The artist David Inshaw has been described as ‘perhaps the greatest living proponent of the English Romantic tradition’ in direct line of descent from Blake, Palmer, Spencer and Nash and it is somehow fitting that I am writing this on St George’s day as no other current artist seems able to express the essence of Englishness as he does.
His latest show is at London’s Fine Art Society, held to celebrate the artist’s 70th birthday this March, and the gallery is keen to stress that this is not just a retrospective as it also contains new work made expressly for the exhibition. It has been curated by the eminent art historian Robert Upstone, for 23 years Curator of Modern British Art at the Tate, who have lent Inshaw’s most famous work – The Badminton Game (1972-73).
This is the picture that brought Inshaw to public attention after it was displayed at the ICA Summer Studio show in 1973 and it is a good place to start viewing his work in the gallery. It shows two young women playing badminton in the garden of an imposing, Georgian red-brick house. All the elements in the painting existed near Inshaw’s own house in Devizes, but the artist has described how he changed them “in order to increase the mystery and wonder I felt all around me in this magic place.”

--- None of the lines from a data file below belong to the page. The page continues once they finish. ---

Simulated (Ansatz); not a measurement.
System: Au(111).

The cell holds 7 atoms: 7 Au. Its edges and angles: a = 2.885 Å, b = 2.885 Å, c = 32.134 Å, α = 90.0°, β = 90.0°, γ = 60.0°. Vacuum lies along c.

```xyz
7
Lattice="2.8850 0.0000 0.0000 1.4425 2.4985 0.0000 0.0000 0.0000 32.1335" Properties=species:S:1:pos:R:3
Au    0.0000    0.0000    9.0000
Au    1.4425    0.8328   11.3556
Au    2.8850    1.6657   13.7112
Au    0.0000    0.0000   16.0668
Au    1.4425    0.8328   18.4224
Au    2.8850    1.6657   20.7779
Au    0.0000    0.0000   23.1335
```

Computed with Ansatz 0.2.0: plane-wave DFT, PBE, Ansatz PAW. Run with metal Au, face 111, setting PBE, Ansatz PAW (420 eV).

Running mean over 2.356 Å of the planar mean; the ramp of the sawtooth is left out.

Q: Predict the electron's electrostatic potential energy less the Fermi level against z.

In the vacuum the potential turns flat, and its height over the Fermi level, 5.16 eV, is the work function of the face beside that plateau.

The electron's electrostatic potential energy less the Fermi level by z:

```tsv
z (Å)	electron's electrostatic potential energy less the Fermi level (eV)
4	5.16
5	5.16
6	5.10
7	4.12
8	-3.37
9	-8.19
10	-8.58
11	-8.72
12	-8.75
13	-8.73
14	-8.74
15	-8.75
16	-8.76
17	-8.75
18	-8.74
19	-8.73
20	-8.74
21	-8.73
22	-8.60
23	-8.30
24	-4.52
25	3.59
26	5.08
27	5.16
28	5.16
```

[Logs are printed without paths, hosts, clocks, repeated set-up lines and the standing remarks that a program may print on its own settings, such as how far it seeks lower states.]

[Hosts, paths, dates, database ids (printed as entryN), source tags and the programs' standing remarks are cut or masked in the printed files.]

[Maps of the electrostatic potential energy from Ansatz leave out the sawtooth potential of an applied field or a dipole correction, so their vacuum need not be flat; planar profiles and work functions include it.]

Inshaw was in love with both the women at the time and says he only realised in retrospect the phallic implications of the topiary in the background. He has since stated, “it’s a very hopeful picture and only slightly disquieting because I was discovering all about Wiltshire (but not so much about women).”
His process was to dress the girls in then-fashionable Biba clothes, photograph them and use these shots to produce drawings for the final work. He used extremely fine sable-hair brushes and the viewer can almost make out individual leaves, so precise was his eye. And, as Upstone points out, for a short period of time the pubic will be able to get very close to the canvas and study the artist’s technique in detail.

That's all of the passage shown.